A beautiful diary from the perspective of a zucchini plant being grown on the International Space Station. He is lonely, but full of love, and I can only imagine the astronaut writing on his behalf might feel similar.
I sprouted, thrust into this world without anyone consulting me. I am not one of the beautiful; I am not one that by any other name instills flutters in the human heart. I am the kind that makes little boys gag at the dinner table thus being sent to bed without their dessert. I am utilitarian, hearty vegetative matter that can thrive under harsh conditions. I am zucchini – and I am in space.
His growth brings joy in space:
My gardener fusses with my leaves. I am not sure if I like that. I now have four and I do not quite understand why he behaves this way. He sticks his nose up against them. Does he take me for some sort of a handkerchief? Apparently he takes pleasure in my earthy green smell. There is nothing like the smell of living green in this forest of engineered machinery. I see the resultant smile. Maybe this is one of my roles as a crewmember on this expedition.

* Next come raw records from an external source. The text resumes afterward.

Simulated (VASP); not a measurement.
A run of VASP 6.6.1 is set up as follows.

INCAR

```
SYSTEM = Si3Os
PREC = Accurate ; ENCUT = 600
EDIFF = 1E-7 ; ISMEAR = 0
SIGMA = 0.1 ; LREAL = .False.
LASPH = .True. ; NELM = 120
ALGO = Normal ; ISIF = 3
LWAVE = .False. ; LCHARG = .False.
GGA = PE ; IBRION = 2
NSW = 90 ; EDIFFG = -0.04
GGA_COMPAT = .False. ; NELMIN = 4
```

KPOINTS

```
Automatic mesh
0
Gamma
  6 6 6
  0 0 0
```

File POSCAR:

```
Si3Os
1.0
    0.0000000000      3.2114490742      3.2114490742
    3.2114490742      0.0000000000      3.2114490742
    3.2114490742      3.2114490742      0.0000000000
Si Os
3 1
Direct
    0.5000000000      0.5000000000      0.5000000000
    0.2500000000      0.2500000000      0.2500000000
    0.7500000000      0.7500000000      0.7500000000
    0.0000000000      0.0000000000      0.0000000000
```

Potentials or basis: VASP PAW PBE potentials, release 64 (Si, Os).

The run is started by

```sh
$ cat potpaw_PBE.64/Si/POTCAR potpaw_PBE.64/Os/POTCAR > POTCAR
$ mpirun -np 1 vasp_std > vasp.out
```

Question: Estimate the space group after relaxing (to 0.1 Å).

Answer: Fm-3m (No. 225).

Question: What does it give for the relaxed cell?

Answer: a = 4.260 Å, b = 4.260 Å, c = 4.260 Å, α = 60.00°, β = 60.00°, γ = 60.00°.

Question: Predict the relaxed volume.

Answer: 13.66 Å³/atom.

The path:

On Valentine’s day, when the astronaut is speaking with his partner on Earth:
He said to her, “I can not offer you much; I can only give you a space zucchini.” The image of my orange blossom was beamed across the void between spacecraft and Earth. Her heart melted. I felt as much a rose as any rose could ever be. He picked my flower and opened a large book, an atlas. Placing my bloom on the map of Texas, over Houston town, he closed the book and clamped it shut with a piece of Kapton tape. He said come July, when our mission is over, he will present this to her in person. I thought that something must be wrong for both of them had tears. In space, tears do not run down your cheeks but remain as a glob in the corner of your eye.